I plan tomorrow to revamp my office. From head to toe while my sweetie sleeps and by wed. have my store ready to open. IT'S about time don't ya think??

I love being an AUNT....I think about it often and I just love being one. My nieces and nephews are the most awesome kids on the earth!

I am going to start a new book and bible study.I am pretty excited about...It's by Beth Moore in my humble opinion you can't go wrong there.

I think I have some of the most amazing friends...Far and wide..I have friends that I can count on and depend on I am blessed.

I have my mom's sewing machine and I can not tell you how excited I am to start sewing..Wooo baby pretty things are to come.

Chad is off Monday and Tuesday THANK YOU LORD!! I LOVE my "chad days" that man just makes me happy...he makes me smile...he makes me ...oh sorry you get the point right!  :0)

I had a kiwi, spinach and red pepper salad today with feta cheese and raspberry dressing. Wooo baby talk about good!
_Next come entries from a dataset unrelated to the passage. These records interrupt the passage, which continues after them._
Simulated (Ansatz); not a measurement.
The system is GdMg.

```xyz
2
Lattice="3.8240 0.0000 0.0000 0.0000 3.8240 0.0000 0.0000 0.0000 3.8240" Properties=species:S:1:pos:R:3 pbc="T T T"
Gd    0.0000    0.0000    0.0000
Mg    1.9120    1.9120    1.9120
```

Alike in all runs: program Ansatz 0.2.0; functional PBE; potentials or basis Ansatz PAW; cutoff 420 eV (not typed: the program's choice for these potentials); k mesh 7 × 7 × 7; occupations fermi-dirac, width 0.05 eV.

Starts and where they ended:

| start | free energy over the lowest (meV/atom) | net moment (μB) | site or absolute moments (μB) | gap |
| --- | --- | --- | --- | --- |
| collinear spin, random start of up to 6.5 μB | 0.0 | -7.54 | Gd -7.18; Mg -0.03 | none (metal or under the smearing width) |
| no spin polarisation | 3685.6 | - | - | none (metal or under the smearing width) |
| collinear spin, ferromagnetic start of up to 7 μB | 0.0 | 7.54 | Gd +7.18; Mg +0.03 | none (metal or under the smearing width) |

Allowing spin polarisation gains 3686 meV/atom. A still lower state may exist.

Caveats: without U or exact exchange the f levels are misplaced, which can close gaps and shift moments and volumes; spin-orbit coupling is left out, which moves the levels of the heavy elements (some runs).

I think the benadryl is taking affect and I  need to get off here.... so till next time!
hugs and love,
Francine

Friday, February 3, 2012

The BIG "D"

I have just finished reading the blog of a person I have been reading for a VERY LONG time.... when I realized due to circumstances in MY life I have missed reading for almost a month. I was shocked to discover that she is going through a very very tough time and has moved her children and her somewhere new WITHOUT her HUSBAND! Not because she wanted too but because HE did not want to be a part of there lives anymore. Folks this makes me sosoooooooooo SAD! My heart breaks and tears come to my eyes...I started just thinking over the past few years I know several (including me) women who have faced the big "D" and lives were shaken, hearts broken and children shook in such a way that it takes forever to just find balance in your life. **** I KNOW men go through this too I just don't know any men right now that are so DON'T leave me hate mail i will come get you if you do. Ha********
It seems so easy to say "I don't love you anymore I want a divorce, or I have fallen in love with someone else i want out"  it shakes you in such a way that you do not know what to do... how to go again, how to move or react or how to do anything. In my case it was absolutely without a shadow of a doubt the BEST thing for me but at that point in time my world was crashing! I however have been blessed enough by GOD to be given a second chance and now that I am engaged to be married again I know this time I AM marrying my soul mate but not everyone gets that chance or wants to risk it and try it again. So I am sad and heart broken for lives that have to start over, for hearts that have to mend and for tears that must be shed. I am praying for this sweet lady and her babies as they pick up the pieces and move on and I pray that God will leave her heart softened and knowing that HIS will is best!  I am so grateful that GOD gave me my Chad and with him my heart was healed and fixed and now I start again but I am also thankful because i know with him I am safe and with him my HEART IS SAFE!!!
This morning I will take time and pray for this family and really anyone else going through this...... It's a sad situation and its a hard thing to deal with but in the end there IS balance and eventually they will see the light.. It's there I promise it just may be a little hard to see right now...
God is always there always,always and always!!!
hugs and love,
Francine










With Christ ALL things are possible! Francine

It's been a while............................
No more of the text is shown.